Template for apenwarr's political opinions

It's that time of year again apparently. Rather than fill in the template for you this time, I'll just give you the general outline of what I always think of your pointless and uninformed politically-motivated petition. That way you can guess, in the future, what I will say, and I won't have to actually say it.

First of all, cut it out with the ad-hominem attacks. Stick to the actual issues. If you don't like the other guy's TV ads, and you loudly say so, then you are the one not talking about the issues, and it's your fault. Be better than that. When you rise above the sludge, people will notice. You won't have to tell them.

Pay attention to people's biases. If there's a web site lobbying for something, figure out who runs it. If you agree with a web site lobbying for something, be especially suspicious, because while you agree with their main point, they might be using your general agreeableness to slip by some absolute lies. They're lobbyists! Lobbyists lie! If you don't see any lies on that lobbyist site, YOU ARE A VICTIM OF MANIPULATION.

Remember that most branches of the government are not directly controlled by elected officials. Elected figureheads are at the top of the pyramid, but they swap out frequently and rarely have time to learn every detail. Thus, when an unelected regulator makes a decision, it's rarely motivated by re-election or party sponsors or whatever, because the person making the decision usually doesn't care about those things. The decision might still be wrong for many reasons, but it almost always isn't political reasons. Thus, never trust someone who simplistically tells you otherwise. Find out the real reasons a decision was made.

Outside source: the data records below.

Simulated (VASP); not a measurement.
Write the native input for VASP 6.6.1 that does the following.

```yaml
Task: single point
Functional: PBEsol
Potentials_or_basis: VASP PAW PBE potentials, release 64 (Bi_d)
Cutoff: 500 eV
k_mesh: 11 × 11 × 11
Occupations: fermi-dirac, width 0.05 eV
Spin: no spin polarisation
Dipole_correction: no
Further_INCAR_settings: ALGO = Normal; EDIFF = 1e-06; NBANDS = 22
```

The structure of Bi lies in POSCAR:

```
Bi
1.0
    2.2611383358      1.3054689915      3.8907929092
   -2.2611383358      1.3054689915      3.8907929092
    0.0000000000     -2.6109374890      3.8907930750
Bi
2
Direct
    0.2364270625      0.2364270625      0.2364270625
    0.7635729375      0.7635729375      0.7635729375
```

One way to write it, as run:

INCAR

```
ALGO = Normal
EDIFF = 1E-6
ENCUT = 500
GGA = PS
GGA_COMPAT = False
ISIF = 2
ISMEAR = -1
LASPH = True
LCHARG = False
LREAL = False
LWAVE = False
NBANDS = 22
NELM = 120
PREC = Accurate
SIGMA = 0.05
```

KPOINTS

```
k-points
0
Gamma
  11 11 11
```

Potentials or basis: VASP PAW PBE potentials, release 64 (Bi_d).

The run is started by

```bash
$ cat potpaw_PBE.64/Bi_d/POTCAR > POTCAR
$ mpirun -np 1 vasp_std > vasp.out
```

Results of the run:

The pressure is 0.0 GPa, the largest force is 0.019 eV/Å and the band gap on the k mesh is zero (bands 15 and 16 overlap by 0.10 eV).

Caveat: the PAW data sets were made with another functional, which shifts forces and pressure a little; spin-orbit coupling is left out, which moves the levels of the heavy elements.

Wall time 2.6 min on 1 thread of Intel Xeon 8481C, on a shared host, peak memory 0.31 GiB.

Try to imagine that the person making a law or regulation is actually a good person who is trying to do the right thing for everyone. Why would a good person have decided to do what you're angry about? Remember, it's a hypothetical honest person, doing what they honestly think is right. Why do they think that? Could someone reach such a high level of office and be that dumb? Imagine you were that dumb; what would you do to achieve that level of power? Or are you perhaps missing something? Can you figure out what you've missed?

Try to remember that Canada is not the United States. We have a vastly, vastly lower degree of corruption, for many reasons. To skip the idealism, one theory is simply that, at 1/10th the size, it's just not worth infiltrating us. Maybe the person making the decision really is a good person.

Note that at least one of the big political parties has policies that aim to make the rich richer. The funny thing is, virtually everyone reading this article is rich, by the literal definition average people use, or they will be rich before they retire. You might not agree with this party's policies, but if you're surprised when a lot of those policies end up directly benefitting you, then you are much less objective than you think you are. You hate them, but you've forgotten why. If you're honest with yourself, you'll find that you're in the uncomfortable position of disagreeing with policies that are really, really good for you personally. That can be a form of high virtue. Does it feel like hating them is virtuous, or reflexive? There's a big difference.

Most of all:

Do your own research. We have the Internet. We can just look stuff up. Government policies and decisions are published in the open, with tonnes of public review. Yet almost nobody ever actually goes to the primary sources before forming an opinion; they trust what their friends tell them. Ask your friends: did you actually read the primary sources? If they say no, they just heard it from their friends, STOP THEM BEFORE THEY HURT SOMEONE.

The only cure for mob mentality is thinking for yourself.